October 18, 2022
The recently announced rent freeze and eviction ban across Scotland’s rental sector to protect tenants from the cost of living crisis has provoked howls of protest from right across the board – including social landlords. While landlords might object to their business model being temporarily disrupted, there’s little that they can do other than howl their protest. One landlord however seems to be accorded some special privileges within our democratic system which suggests that we are not all quite as equal before the law as one might have thought. Tenants on a certain Balmoral estate might be interested in this.
King Charles has been allowed to vet and potentially lobby for changes to emergency legislation to freeze rents in Scotland because the measures could affect tenants on his private Highland estate at Balmoral.
A bill to stop landlords unjustifiably raising rents for the next six months because of the cost of living crisis is being rushed through the Scottish parliament this week.
The King’s involvement, under rules known in Scotland as crown consent, can be revealed after the rules at Holyrood were changed following a Guardian investigation into the monarch’s power to influence and amend the UK’s laws.
The Guardian revealed last year that ministers in Edinburgh had allowed Queen Elizabeth to vet at least 67 pieces of legislation that affected her personal property and public powers under the arcane custom, inherited from Westminster. A Scottish government memo revealed it was “almost certain” draft laws had been secretly changed to secure the Queen’s approval.
There has been growing criticism that the unelected monarch is able to use the secretive mechanism to secure changes to proposed laws without the public being informed; an allegation rejected by the royal family.
In response, Holyrood’s presiding officer, Alison Johnstone, told the Scottish government it now had to inform parliament as soon as a new bill was tabled whether the monarch had been allowed to see it first.
Previously, ministers would only tell MSPs at the final stages of a bill’s parliamentary scrutiny that the monarch had been allowed to secretly vet it. Ministers have also refused to release letters from the late Queen’s solicitors lobbying for changes on her behalf.

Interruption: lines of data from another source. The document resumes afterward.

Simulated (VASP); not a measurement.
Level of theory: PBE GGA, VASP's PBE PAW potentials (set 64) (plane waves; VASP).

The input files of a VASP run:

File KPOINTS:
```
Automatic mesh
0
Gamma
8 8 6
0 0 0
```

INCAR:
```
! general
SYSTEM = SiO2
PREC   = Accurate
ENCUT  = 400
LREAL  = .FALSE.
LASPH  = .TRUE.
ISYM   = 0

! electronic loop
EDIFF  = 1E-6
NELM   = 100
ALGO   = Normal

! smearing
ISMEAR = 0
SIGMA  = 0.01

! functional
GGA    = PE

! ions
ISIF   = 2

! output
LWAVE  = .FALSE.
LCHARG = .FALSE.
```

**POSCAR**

The cost of living (tenant protection) Scotland bill is the first piece of draft legislation affected by Johnstone’s ruling and is the first at Holyrood to be vetted by the King.
In a further development, Scottish ministers said on Monday they would also start explaining why crown consent was required for new bills. Previously, such explanations have not been made public.
In an announcement a few hours before the rent control bill was published, George Adam, the minister for parliamentary business, said ministers would now explain how a bill applied to the royal family’s personal and official interests, and why crown consent was needed.
What the government does not say is whether any changes were made to the draft bill at the King’s request and, if so, what those were.
The government had previously rejected opposition demands for greater transparency about the monarch’s ability to secretly lobby ministers to change legislation, and the monarch’s rights to scrutinise legislation before MSPs.
A policy memorandum published with the draft bill states: “Crown consent will be required because it is considered that the provisions in the bill affecting private residential tenancies could affect residential tenancies on His Majesty’s private estates and those on land forming part of the Scottish crown estate.”
Crown Estate Scotland manages land and property which were previously held by the monarch, but its profits are used by the Scottish government.
The Scottish Liberal Democrats, who helped reveal last year the extent to which crown consent applies in Scotland, said Adam’s measures “barely scratch the surface”.
Alex Cole-Hamilton, the Scottish Lib Dem leader, said: “This policy would ensure we still remain utterly in the dark. The Scottish government should instead specifically list any changes made to legislation at the request of the King’s lawyers when it arrives at and goes through parliament.
“Everyone deserves to know how their laws are being made because transparency and scrutiny are pillars of our democracy.”
Anas Sarwar, the Scottish Labour leader, said if his party won power at Holyrood it would introduce laws requiring ministers to publish correspondence on the King’s lobbying.
“I think people would expect any democratic system, a system designed for the people and in a representative parliamentary democracy, for these issues all to be out in the open for people to know how decisions are made, why decisions are made and where suggested amendments have come from,” Sarwar said.
As an interim measure, Labour said it hoped to expand Scotland’s freedom of information legislation to include correspondence by the King’s lawyers. A private member’s bill being tabled by Katy Clark, a Scottish Labour MSP, aims to update Holyrood’s 20-year-old freedom of information regulations.
Sarwar’s pledge represents the most radical proposal in the UK to open up the arcane consent mechanism. More than 1,000 laws were vetted by the late Queen during her reign before they were passed by the Westminster parliament.
The UK government will simply state consent has been applied, but provide no further information.
A spokesperson for the King at Buckingham palace said: “King’s consent has been requested for this bill and will be processed in the usual way. Consent is provided on the advice of government in line with convention.”